Strong receptivity to LDS outreach has occurred in most or all areas where the Church in Ghana and Madagascar has established a missionary presence. Commensurate membership and congregational growth has occurred in both countries. In Madagascar, membership increased from 2,634 in 2002 to 9,190 in 2012 (a 249% increase within a decade) and the number of congregations increased from seven to 37 (a 429%) within the same time period. In Ghana, membership increased from 22,164 in 2002 to 52,387 in 2012 (a 136% increase within a decade) and the number of congregations increased from 67 to 148 (a 121% increase) within the same time period. There are many branches and wards that have achieved high rates of member activity and convert retention (60% and higher) in both countries and estimated member activity rates for these countries as a whole appear to range between 40-60%. Missionaries serving in both countries generally report good member-missionary participation in most wards and branches and large numbers of investigators attending church services on a given Sunday.
Remote location has been another factor involved in superior levels of member activity and convert retention. The Saradroa Branch operates in a rural, remote area in the mountains between Antsirabe and Antananarivo whereas the Bibiani Branch is the most isolated mission branch functioning in the Ghana Kumasi Mission as of mid-2013. Distance from mission headquarters and local stake or district leadership has often increased the sense of responsibility for local members in remote locations for meeting administrative and leadership needs as there are no other individuals who can fulfill this role. These conditions have dissuaded mission and area leaders from opening isolated locations to full-time missionaries unless there is a local leadership base to provide fellowship and accountability for new converts. Distance from mission headquarters or the nearest city with a sizable LDS presence has limited contact with mission leadership; another factor that encourages self-sufficiency as local leadership must meet its own needs with often minimal contact from outside leaders.
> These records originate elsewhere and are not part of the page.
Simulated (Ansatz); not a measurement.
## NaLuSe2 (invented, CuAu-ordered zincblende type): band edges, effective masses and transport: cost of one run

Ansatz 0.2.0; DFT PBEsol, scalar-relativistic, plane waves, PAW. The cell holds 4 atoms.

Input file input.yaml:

Mission and area leadership have carefully evaluated the sustainability of a church establishment in Sarodroa and Bibiani. Mission leaders have taken months or even a couple years between the time when the initial request for receiving missionary lessons and the establishment of a church presence was initially received to when official church units are organized. Mission leaders have regularly visited these locations to teach and prepare investigators and members for the establishment of an official LDS presence in order to ensure that interest in the Church is sincere and consistent among prospective members and leaders. Acting under the direction of mission leadership, senior missionary couples have played a valuable role in conducting more regular visits to these locations to prepare individuals for future church responsibilities and identify suitable locations for holding church services and housing full-time missionaries if necessary. Mission leaders in both Sarodroa and Bibiani have been sensitive to meeting the requests of members and investigators in as timely of a fashion as permitted by area leadership and have exhibited kindness and concern to these individuals by advocating for their needs to area leadership.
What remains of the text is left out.